Understanding Martingales Why is the equation $E[X_s|\mathcal{F_s}] = X_s$? I understand the algebraic manipulations that get $E[X_t|\mathcal{F_s}] = X_s$ but can't build intuition on what the point of having a conditional expectation - given the filtration - is if it's just gonna be that it's constant. 
An application of this fact would be useful. If,  $E[X_s|\mathcal{F_s}] = X_s$ then is the $X_s$ on the RHS still a random variable?

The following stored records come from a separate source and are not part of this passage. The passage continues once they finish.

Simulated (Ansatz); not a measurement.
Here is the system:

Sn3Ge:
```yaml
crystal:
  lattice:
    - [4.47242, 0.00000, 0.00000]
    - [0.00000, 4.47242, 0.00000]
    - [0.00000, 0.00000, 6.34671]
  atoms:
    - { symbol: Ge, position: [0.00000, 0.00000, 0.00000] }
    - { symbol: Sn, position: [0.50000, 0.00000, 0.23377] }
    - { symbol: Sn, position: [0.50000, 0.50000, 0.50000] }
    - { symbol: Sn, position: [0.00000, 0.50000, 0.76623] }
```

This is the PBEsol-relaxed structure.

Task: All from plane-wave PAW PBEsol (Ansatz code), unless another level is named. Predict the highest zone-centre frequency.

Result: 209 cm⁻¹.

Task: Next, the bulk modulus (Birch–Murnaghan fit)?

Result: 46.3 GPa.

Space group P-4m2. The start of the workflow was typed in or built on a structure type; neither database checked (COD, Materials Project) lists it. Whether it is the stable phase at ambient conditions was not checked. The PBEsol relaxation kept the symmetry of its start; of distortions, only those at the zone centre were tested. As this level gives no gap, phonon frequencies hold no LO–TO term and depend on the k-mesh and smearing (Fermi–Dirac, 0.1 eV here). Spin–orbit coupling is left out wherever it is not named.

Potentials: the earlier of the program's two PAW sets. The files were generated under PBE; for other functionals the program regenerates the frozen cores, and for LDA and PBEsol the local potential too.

 A: It is important to remember that the conditional expectation is a random variable (hence not constant) that acts as the projection on presupposed information. So in your case $E[X_t|\mathcal{F}_s]$ is the 'projection' of $X_t$ as an $L^1$-function onto the subspace of $L^1$-functions that is 'known' up to time $s$ - the closest random variable to $X_t$ whose values are known from $\mathcal{F}_s$. To say that $E[X_s|\mathcal{F}_s] = X_s$ is simply to say that we already know all that is to know from $X_s$ at time $s$ so any added information at time $s$ (that is $\mathcal{F}_s$) is redundant: the projection of an element on the projected subspace is identical. Thus your intuition is correct in some sense that it is trivial (by adaptedness), but that the martingle-property $E[X_t|\mathcal{F}_s] = X_s$ is highly non-trivial in the sense of projections. Kallenberg's Foundations of Modern Probability treats conditional expectations in this way.
It is also important to realize here the dependence of martingales and its filtration, that is that projecting a random variable onto any other 'known information' may inhibit the martingale property.